Tim Curry Was Also Disappointed By The Ending Of It

Stephen King's 1986 novel "It" is the second longest he's ever written. It is only 14 pages shorter than the 1990 update of his 1978 novel "The Stand," and its prodigious length would rightly lead you to believe it is incredibly dense and eventful. 

"It" tells the story of seven friends, all hovering around age 12, who find their town of Derry, Maine is being periodically stalked by a vicious, monstrous clown that lives in the sewer. The clown is a seemingly supernatural entity that knows their deepest fears and can change its shape to match. It takes a great deal of joy tormenting its targets, and it will only occasionally eat them. The clown calls itself Pennywise. 

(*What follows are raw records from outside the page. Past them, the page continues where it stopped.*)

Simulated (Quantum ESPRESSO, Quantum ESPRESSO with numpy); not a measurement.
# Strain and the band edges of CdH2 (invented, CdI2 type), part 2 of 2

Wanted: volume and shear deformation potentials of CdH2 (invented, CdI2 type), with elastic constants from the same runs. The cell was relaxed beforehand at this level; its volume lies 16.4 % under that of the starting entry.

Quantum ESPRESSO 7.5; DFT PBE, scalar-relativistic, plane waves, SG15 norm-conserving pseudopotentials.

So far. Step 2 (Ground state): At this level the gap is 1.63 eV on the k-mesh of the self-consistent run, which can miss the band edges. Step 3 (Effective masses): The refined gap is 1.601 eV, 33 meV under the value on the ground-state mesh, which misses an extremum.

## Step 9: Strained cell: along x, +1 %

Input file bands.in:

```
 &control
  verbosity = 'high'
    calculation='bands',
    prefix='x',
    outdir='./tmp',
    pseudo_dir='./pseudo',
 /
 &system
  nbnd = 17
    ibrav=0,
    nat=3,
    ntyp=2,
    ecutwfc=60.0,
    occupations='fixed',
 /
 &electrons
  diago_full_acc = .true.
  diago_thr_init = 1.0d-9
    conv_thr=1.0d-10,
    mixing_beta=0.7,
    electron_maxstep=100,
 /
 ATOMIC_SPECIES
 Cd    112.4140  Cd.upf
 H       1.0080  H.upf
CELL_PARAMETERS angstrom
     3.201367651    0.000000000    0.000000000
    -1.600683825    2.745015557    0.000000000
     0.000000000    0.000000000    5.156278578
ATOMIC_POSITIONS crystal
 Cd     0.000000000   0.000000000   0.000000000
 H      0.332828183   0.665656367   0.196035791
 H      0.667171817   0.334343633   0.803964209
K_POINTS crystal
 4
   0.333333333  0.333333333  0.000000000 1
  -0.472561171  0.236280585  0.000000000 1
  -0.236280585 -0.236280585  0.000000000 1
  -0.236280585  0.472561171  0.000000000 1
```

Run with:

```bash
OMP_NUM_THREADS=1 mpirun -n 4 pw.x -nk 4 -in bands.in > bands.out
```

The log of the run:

The bulk of the book takes place in the 1950s, and in depicting instances of domestic abuse, bullying, and everyday hate, it serves as a commentary of the placid Rockwellian picture Americans tend to paint of suburban post-war America. In the 1950s, the friends ultimately gather up childhood totems — slingshots and the like — and confront the clown in the sewers under Derry. Fast forward to the 1980s, and the friends have all grown into unhappy, fearful adults, still living in fear that the childhood clown will eventually return. In the book, it's revealed that Pennywise is an ancient evil space deity that landed on earth centuries ago and has been going through 27-yearlong hibernation cycles underneath Derry, awakening to feed on the children. 

In 1990, director Tommy Lee Wallace ("Halloween III: Season of the Witch," "Fright Night Part 2") adapted Stephen King's massive missive into a 190-minute, two-chapter miniseries starring, among others, Jonathan Brandis, Seth Green, John Ritter, and Harry Anderson. The first part of "It" took place in the 1950s, while the conclusion took place in the 1980s. Tim Curry plays Pennywise, in one of the actor's more notable roles in a career full of them. 

It's It!

By 1990, Tim Curry had already gained a reputation for playing gloriously quirky characters, outsiders, and heavies. Curry's most memorable role is likely that of Dr. Frank-N-Furter in "The Rocky Horror Picture Show," but is just as well known for paying the evil Rooster Hannigan in John Huston's "Annie"; the devil himself, called Darkness, in Ridley Scott's "Legend"; and the prim and possibly murderous butler in "Clue." Curry's on-screen charisma was well known by the time he was cast as Pennywise. 

Pennywise offered Curry an enjoyable acting challenge. A murderous shapeshifting clown from beyond the stars leaves open a lot of possibilities. In a 2017 interview with The Guardian, Curry revealed the research he did for the role and how he came to an abiding understanding of what function Pennywise played in the lives of the youthful protagonists. He had read a lot of Stephen King before, so didn't have a lot to catch up on: 

"I'd read most of his books before doing 'It'; he's such a great storyteller. I love that he is more likely to quote Springsteen than Shakespeare. He's got a great sense of how children think and speak. And a feeling for landscapes. I think he knows that everyone is vulnerable to something. I haven't met him. I wish I had."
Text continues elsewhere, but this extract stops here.